“A”-7

10 Oct. 1928 – Aug. 1930, 4-7 Aug. 1930 /
Poetry 37.5 [The “Objectivists” issue] (Feb. 1931); An “Objectivists” Anthology (1932); Active Anthology (1933)

 

“A”-7 is a sequence of seven sonnets and the first of three odd-numbered movements of “A” that adopt strict conventional Medieval and Renaissance forms, to which can be added “‘Mantis’” and the ballade concluding “A”-8. In “American Poetry 1920-1930,” written around the same time LZ was finishing “A”-7, he remarked: “Pound’s contribution is quantity, and the dealers in stock and trade sonnets and iambs have never taken up his challenge. They have also dissipated the sonnet as a form; it is time someone resurrected it” (qtd. from the original published version in The Symposium 2.1 (Jan. 1931): 74; see Prep+ 143-144).

 

Sonnets 1, 3, 5 and 6 follow the rhyme scheme: abab cdcd effe gg; with the other sonnets playing variations on this scheme in their final six lines, until in the final sonnet the rhyme scheme breaks down altogether in the sestet.

 

When first published in the “Objectivists” issue of Poetry (Feb. 1931) and then again in An “Objectivists” Anthology (1932), this movement had the subtitle, “There are different techniques,” which is quoted from EP as found at “A”-1.4.13.
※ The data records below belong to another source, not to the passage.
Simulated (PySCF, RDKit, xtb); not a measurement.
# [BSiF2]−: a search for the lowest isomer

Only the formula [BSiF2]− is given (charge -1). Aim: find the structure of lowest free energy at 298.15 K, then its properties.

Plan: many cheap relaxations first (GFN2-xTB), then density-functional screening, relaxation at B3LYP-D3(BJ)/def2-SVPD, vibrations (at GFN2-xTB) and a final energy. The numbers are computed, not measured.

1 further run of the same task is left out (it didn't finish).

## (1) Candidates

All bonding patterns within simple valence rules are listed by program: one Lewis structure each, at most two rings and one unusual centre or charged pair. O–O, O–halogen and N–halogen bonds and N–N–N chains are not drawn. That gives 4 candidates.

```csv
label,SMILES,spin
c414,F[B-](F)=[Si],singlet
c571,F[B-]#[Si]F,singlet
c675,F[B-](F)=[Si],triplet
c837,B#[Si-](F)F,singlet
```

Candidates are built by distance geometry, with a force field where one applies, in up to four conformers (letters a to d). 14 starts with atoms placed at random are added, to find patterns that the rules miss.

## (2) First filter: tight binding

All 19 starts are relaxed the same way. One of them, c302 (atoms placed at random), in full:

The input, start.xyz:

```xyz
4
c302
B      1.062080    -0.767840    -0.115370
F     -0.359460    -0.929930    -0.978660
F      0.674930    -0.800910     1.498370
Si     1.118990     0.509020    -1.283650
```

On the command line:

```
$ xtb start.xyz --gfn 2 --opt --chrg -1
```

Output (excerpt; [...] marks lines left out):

39.1      Horses: in the first instance the poet is referring in this poem to sawhorses, which are being used to mark off a section of a street under repair; therefore they have “Street Closed” printed on their “stomachs” (39.9). Scroggins suggests (359) a possible source for the subject of this poem in Guillaume Apollinaire’s poem “Chevaux de Frise” (Friesland horses) from Calligrammes (1918), in which the poet verbally transforms bared wire covered wooden frames, called Friesland horses, into actual horses. In the work LZ ghost wrote for his friend René Taupin beginning in later 1931, Le Style Apollinaire (1934), he quotes the lines: “Non chevaux barbes mais barbelés / Et je les anime tout soudain” (Not Barbary horses but barded wire / And I give them sudden life) (238-239). Also see numerous references to horses throughout “A”, as indicated in the index.

39.1      manes: horse manes, but manes were also spirits of the dead in ancient Rome; anagrammatically there is as well a pun on names (see 41.3). Probably it is relevant that violin bows are typically made with horsehair, although this would be from the tail rather than the mane. 

39.2      airs: in Renaissance usage an accompanied song; also breath or to make out of air.

39.4      singing gut: instrument strings, traditionally made out of animal gut, catgut; see 2.6.5.

39.8      two legs stand A, four together M: shape of sawhorses seen from end view. Kenner points out (“Of Notes and Horses,” in Terrell 190) that AM suggests God’s response to Moses concerning his name: “I AM THAT I AM” (Exodus 3:16; see 12.163.24). This in turn might invoke Samuel Taylor Coleridge’s definition of the primary imagination: “the living power and prime agent of all human perception, and as a repetition in the finite mind of the eternal act of creation in the infinite I AM” (Biographia Literaria, Chap. 13).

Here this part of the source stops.